Call me crazy, but I'm starting to think AT&T might actually be trying to get bad publicity.
I mean, come on: First, the company pulls the plug on its unlimited data plans, leading to what's being described by some as a bait-and-switch, especially for iPad 3G users. As my colleague Dan Frakes over at Macworld points out, the new setup reneges on AT&T's promise that iPad users could activate unlimited 3G service on-demand, when they needed it, without any contract or commitment.
To be fair, the AT&T data plan shift may not be bad for everyone -- some users may end up paying less as a result of the change -- but there's no question that plenty of people don't see it as a positive. AT&T's newly added $20 fee for tethering on top of that doesn't help matters, either.

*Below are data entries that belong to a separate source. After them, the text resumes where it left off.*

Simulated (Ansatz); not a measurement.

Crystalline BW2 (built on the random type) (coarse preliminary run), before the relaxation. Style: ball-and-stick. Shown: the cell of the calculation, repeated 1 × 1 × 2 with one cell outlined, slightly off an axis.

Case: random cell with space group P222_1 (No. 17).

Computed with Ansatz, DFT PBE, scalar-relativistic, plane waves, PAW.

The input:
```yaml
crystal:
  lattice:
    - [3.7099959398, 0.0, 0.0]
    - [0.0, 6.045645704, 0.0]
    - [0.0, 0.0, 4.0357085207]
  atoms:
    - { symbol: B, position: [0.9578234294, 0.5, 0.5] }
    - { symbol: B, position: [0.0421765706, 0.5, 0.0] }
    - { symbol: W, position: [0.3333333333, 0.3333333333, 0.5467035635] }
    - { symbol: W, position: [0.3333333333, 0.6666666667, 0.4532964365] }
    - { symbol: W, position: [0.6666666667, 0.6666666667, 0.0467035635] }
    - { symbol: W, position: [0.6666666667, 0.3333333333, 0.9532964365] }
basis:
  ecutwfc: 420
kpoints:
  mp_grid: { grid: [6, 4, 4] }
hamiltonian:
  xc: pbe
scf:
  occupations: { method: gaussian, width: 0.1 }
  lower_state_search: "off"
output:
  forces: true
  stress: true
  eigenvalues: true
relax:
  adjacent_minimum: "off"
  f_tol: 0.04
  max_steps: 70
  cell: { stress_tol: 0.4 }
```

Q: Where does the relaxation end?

AT&T's Data Pricing and Beyond
If the data caps and their effect on iPad promises were AT&T's only problem, I might be willing to cut it some slack. But they aren't. AT&T's love-hate relationship with its customers has been more of a hate-hate relationship for quite some time now. Even if you don't take the seemingly never-ending network performance problems into consideration, the company just seems hell bent on driving its reputation further and further into the metaphorical toilet.
Take, for example, AT&T's other PR disaster du jour: Someone from the company's "executive response team" apparently threatened a customer with legal action because the guy e-mailed AT&T's CEO. Oh, the humanity!
As first reported by Engadget, AT&T customer Giorgio Galante says he sent two e-mails over a span of two weeks to CEO Randall Stephenson. Galente says one e-mail asked about bumping up his iPhone upgrade eligibility date, while the other complained about the aforementioned data plan change. Neither e-mail, according to Galente, was in any way rude, hostile, or threatening.
Yet, soon after his second message was sent, Galente says he received a voicemail from an AT&T flack "thanking" him for his feedback -- and informing him he'd be the recipient of a cease-and-desist letter if he tried to contact Stephenson again. You can read both e-mails and hear the voicemail for yourself at Galente's Tumblr blog.
AT&T reportedly apologized for the incident late Thursday afternoon. But in my book, treating a customer like crap and then apologizing once you realize your voicemail's on the Internet isn't a great way of doing business. It's like the guy who punches you in the face and then says he's sorry when your bodybuilder buddy walks up. Despite his feigned remorse, that man is no gentlemen.
So back to my original point: Is AT&T actively competing for some weird kind of "Worst Company Ever" award? Because if so, it's making great strides toward a crowning victory. I'm not sure what else to make of this week's ordeals, especially when you combine them with everything else the company's thrown at us over the past couple years.
The most sensible explanation I've heard so far is that CEO Randall Stephenson might actually be a character played by Stephen Colbert. If only that were true, it'd suddenly all make sense.